It takes a lot of thought and planning to get to that place, so I will write about that process, and soon. But this week three subscribers - Curtis James, Dave Lee and Ally Farrell - asked me versions of the same question, and it’s such a likably practical one I thought I’d go for it first.

Curtis asked: ‘What’s your version of Kubrick’s boxes? Do you have a system you use for tracking and then reviewing those seeds of ideas?’ Dave reiterated the question, and Ally wrote, ‘When you go down a rabbit hole, how and where do you document everything in an organized and structured way?’

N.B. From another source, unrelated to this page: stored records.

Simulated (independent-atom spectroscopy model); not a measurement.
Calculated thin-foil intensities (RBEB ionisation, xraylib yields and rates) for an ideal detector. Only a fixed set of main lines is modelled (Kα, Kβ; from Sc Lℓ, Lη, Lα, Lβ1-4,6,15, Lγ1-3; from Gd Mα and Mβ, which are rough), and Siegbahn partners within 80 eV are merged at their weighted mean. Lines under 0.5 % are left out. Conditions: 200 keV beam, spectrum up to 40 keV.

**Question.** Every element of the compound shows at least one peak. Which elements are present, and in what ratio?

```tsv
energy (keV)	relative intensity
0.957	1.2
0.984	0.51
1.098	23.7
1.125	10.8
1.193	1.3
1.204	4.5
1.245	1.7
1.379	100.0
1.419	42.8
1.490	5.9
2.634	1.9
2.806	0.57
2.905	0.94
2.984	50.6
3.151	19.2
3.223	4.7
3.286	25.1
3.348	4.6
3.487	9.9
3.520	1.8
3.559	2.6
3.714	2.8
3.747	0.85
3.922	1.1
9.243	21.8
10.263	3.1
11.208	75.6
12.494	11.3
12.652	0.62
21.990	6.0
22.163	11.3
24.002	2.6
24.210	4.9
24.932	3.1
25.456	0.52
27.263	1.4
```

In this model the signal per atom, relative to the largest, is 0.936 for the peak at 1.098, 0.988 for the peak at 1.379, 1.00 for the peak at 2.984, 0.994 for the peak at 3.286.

Organized and structured are words close to my heart. You should see some of my family members’ laptops. It’s like someone blew up a library. But not mine. Life is chaotic enough without your screen being a cacophony of horrifically overlapping folders.

If people don’t recognize Curtis’s Kubrick reference, here’s a two-minute clip from my film Stanley Kubrick’s Boxes. I got to be the first person to look through the thousand boxes Kubrick left behind. I originally called the film Citizen Kubrick, but I changed the title because of concerns it might perpetuate the myth of Kubrick the crazy hermit. But if I was on a search for his Rosebud, this clip shows that maybe it wasn’t inside a box, but was the box itself:

Anyway, back to how I organize my own research. I thought the easiest thing would be to show you some screenshots.

My main screen is as minimalist as possible:

And that’s basically it. I can watch the sunset over the Pacific unencumbered by pandemonium. Inside those two folders are many more folders.